Tie your shoes, Walter!
So when I was a kid, I couldn’t tie my shoes. A common misconception people have about me is that I’ve fixed this issue. I haven’t. Sure, I can tie my shoes, but I only know the bunny ear method. I’m not kidding, I’ve never learned to tie my shoes with a single knot like most people. My parents could never get me to understand, and I’d work myself up into quitting each and every time they tried. I hated it.
First grade came around and I had no method whatsoever of tying my shoes when they came undone. All my friends, classmates, kids that thought I was smart, they all could do it, but I couldn’t. And so if my shoes ever came undone, I’d deal with it rather than ask anyone to help tie them for me. I was too embarrassed.
One day at recess, I climbed up a playground fort and went to hide up high away from view. My shoes had come undone and I tried tying them. Didn’t work. I just sat there trying many different things, and then this kid named Keegan came up to me, and I immediately stood up.
Keegan was a rough kid. If every grade has that one kid with significant anger issues, he was that kid. He’d flipped desks over, thrown chairs across the room. For such a young kid, he carried in him the rage of Rome. And when he came up to me, I didn’t want to be caught in one of his bad moods. I didn’t want him saying anything about me being too stupid to even tie my shoes. I didn’t want him saying anything. But he did.
“You don’t know how to tie your shoes?”
I sighed. I knew what was coming.
Keegan had let me have it before. The year before in kindergarten, Keegan had asked if I wanted a knuckle sandwich, and I had no idea what it was so I said yes. And then he actually punched me. He had pushed me off a swing before, kicked me in the shins playing soccer, and even a week prior had thrown me to the ground over a game of basketball.

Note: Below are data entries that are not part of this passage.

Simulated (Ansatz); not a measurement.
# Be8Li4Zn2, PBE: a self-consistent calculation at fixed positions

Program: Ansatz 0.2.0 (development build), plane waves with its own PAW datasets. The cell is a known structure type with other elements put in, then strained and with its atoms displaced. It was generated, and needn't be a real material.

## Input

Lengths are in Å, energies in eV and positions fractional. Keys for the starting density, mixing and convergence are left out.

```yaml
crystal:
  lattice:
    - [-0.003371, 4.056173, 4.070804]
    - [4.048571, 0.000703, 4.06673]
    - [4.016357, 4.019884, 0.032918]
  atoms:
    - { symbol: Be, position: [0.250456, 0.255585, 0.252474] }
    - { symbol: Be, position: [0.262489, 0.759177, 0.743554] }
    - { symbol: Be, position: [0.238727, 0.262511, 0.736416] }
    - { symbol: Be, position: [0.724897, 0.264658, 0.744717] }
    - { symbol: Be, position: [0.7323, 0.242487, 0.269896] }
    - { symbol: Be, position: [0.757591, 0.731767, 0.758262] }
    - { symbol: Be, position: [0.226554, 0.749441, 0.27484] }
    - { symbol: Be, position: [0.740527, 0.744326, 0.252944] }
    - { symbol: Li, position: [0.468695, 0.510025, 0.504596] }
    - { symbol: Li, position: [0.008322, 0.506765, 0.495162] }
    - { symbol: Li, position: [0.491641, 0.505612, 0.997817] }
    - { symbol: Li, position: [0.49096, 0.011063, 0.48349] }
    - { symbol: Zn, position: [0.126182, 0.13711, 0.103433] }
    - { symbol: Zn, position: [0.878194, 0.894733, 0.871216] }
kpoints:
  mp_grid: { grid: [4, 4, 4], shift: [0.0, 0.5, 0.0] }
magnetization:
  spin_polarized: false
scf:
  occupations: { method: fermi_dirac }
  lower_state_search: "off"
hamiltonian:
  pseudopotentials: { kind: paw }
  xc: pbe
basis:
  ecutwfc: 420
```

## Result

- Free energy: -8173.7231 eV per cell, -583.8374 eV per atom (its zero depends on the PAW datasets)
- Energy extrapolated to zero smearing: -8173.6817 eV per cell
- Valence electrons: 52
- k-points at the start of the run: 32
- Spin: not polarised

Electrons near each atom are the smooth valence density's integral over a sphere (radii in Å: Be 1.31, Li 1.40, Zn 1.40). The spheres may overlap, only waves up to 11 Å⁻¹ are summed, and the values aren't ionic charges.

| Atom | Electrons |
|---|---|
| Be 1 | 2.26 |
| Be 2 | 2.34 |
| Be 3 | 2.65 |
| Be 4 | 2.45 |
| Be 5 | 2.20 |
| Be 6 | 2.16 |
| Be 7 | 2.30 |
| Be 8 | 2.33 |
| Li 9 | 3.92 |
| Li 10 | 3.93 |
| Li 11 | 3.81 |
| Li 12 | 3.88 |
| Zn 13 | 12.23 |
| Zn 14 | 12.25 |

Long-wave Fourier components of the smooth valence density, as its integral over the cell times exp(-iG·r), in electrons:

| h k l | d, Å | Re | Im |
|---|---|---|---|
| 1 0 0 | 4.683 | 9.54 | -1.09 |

But instead, that day, he said:
“Here, I can help you.”
I had never known Keegan to be nice or gentle. Even when he said that, I thought he was about to punch me or grab one of my shoes and throw them down to the ground. But he didn’t.
He sat down with me. He untied one of his shoes, and he told me, “I don’t understand how everyone else ties their shoes. I tie mine with two loops.” And he showed me the bunny ear method, just like that. I got my shoe laces and made the two loops and then knotted them together. And then I did it again and again. And quickly I found myself, for the first time ever, smiling in his presence.
Over the course of a single recess, I went from not being able to tie my shoes to knowing a method that has helped me my entire life. I don’t know any other method, and I don’t think I want to at this point. That memory is just too special to me. That kid Keegan was one of my many bullies as a kid, but for 10 minutes he helped me with something that’s kept helping up to this very day.
I don’t think I ever saw Keegan again.